Ken wrote:
>Def 12 on monoidal equivalence rubs me strangely, because FG->1 and GF->1 feel like they "want" to be a unit & counit

Yes, I was also waiting for an opportunity to ask about existence of identities similar to that of adjoints and what do they mean. Here are a few pictures:

So as I understand, **equivalence** means that we are trying to find a similar piece of structure between \\(C\\) and \\(D\\), and once we found it, we want some property being preserved. Still I need to catch up, so what I'm saying further is not precise at all, but it seems that with equivalence we are preserving products (or more generally limits). Also it seems that monoidal products can be constructed using products in a category. For example we can have a functor \\(\otimes: (b, c) \mapsto a, (b, a) \mapsto a, (c, a) \mapsto a\\), and using it we make \\(C\\) into monoidal category.
Similarly for co-equivalence (I totally made up this, need to find out what it name is), when you have natural transformation arrows reversed - this time we preserve coproducts.
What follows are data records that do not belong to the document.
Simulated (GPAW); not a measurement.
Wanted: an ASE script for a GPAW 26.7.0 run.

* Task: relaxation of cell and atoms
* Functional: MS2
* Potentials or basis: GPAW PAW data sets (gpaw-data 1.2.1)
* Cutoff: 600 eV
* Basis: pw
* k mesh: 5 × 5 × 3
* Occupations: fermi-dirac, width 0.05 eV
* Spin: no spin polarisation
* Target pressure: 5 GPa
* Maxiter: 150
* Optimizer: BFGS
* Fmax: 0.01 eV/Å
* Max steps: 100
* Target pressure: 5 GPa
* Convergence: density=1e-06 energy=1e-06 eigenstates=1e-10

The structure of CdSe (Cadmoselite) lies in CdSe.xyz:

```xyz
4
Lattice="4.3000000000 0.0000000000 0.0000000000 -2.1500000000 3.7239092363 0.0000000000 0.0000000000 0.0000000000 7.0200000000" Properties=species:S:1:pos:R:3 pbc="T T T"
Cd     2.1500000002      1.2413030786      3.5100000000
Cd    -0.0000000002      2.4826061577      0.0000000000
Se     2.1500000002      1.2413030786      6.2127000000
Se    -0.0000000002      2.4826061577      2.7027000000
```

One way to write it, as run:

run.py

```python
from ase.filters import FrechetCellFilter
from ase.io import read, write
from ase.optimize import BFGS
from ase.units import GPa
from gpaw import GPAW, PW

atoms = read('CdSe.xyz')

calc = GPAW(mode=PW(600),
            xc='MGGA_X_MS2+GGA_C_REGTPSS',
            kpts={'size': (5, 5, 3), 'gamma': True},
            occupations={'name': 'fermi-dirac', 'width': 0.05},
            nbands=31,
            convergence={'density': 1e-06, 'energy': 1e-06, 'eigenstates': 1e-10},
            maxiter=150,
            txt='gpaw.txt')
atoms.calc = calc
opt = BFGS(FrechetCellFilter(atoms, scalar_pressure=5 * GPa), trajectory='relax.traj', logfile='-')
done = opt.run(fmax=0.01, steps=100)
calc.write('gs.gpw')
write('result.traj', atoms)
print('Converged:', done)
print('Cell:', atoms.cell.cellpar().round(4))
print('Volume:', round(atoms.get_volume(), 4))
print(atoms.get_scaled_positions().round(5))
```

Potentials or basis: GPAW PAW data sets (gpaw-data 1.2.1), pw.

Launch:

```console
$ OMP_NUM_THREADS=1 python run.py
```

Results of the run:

From these one can easily pick up unit and counit. Using unit \\(1_C \Rightarrow G \circ F\\) we contract \\(C\\) to \\(G \circ F\\) along morphisms, and using counit \\(F \circ G \Rightarrow 1_D \\) we ensure that \\(G \circ F \circ G \circ F\\) is naturally isomorphic to \\(G \circ F\\).

Hopefully at least something from above makes any sense.

**EDIT 1** While I was writing this, John already answered this question in 11.